One of you helpful people mentioned that I should use the little metal caps from old spark plugs to make the 4th Hand Tool even better. The only problem was that I don’t normally save old spark plugs and the one’s that I had didn’t have the sleeves- they were cast without ‘em.
The hardware store once again proved to be a good source for stuff. I found nylon bushings or sleeves or whatever they are in the loose parts bins where I go to find all my metric screws.
Sorry, the camera didn’t rotate the picture and neither did any of the software.
In the picture in the previous post you can see how I used it to space the 4th Hand Tool away from the throttle cam leaving me with more space for my hands and tools. A great idea. Thanks to adastra for mentioning it.
You saw a picture of the awesome ferrules that came on my scoot when I had them all apart for cleaning. The problem then arises that I must put the little press back into the ferrule before the screw and make sure it’s oriented properly for tightening. Here’s how I did it:
Get a small bit of grease on the bottom of the screw:
Then pick up the press:
…and screw it into the ferrule. Presto.
Did I mention that the 4th Hand Tool is brilliant? If I didn’t, it’s Brilliant. It makes cake work out of adjusting cables.
(no pictures of the clutch cable assembly)
On to the front brake cable. While poking through the parts I realized that the bracket came with orientation markings:
That made it easy to get the parts together properly and finish that up.
With all the controls attached and roughly adjusted, I turned back to the details of the headset.
Reattaching the right side switch assembly:
Looking for the speedometer cable cuff. It’s in there somewhere!
I tried the old “air up the tube from the bottom” trick but I couldn’t get enough flow. So I grabbed a length of stainless wire and fashioned a hook then spent a good 15 minutes fishing around in there trying to catch it and pull it up. I finally got it, but not before I got the feeling it would be easier to slim-jim most cars.
Putting the finishing touches on the bike, I couldn’t help but be a little giddy. It’s been months since I put it up on the table. I backed it down and started it. It idles pretty well without having done anything but return the adjustments in the carb to where they were when I took it apart.
I took it for a little spin and discovered that the front brake binds horribly when I use it. It’s like there’s not much there, then suddenly it’s almost skid time.

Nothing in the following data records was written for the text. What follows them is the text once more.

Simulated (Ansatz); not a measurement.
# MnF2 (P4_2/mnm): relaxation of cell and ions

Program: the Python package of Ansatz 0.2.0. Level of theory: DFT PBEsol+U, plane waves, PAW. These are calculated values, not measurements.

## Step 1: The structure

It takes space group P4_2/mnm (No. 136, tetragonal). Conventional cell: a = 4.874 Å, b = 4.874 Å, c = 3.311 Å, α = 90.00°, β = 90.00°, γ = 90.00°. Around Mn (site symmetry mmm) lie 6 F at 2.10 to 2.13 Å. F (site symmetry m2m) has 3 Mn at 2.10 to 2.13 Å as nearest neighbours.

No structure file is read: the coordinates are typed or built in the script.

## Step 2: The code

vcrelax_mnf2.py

Upon inspection, the shoes, which were installed last fall seemed to have a glazed-like surface on them. So I sanded them down a bit and reinstalled.
It’s much better but not perfect. Perhaps it wouldn’t be so dramatic using the front brakes if the suspension didn’t bottom out every time? I suppose a new spring and shock are in the (near) future.
In the mean time, I’ll take it out for a spin on the next nice day and get the carburetor dialed in once it’s good and hot.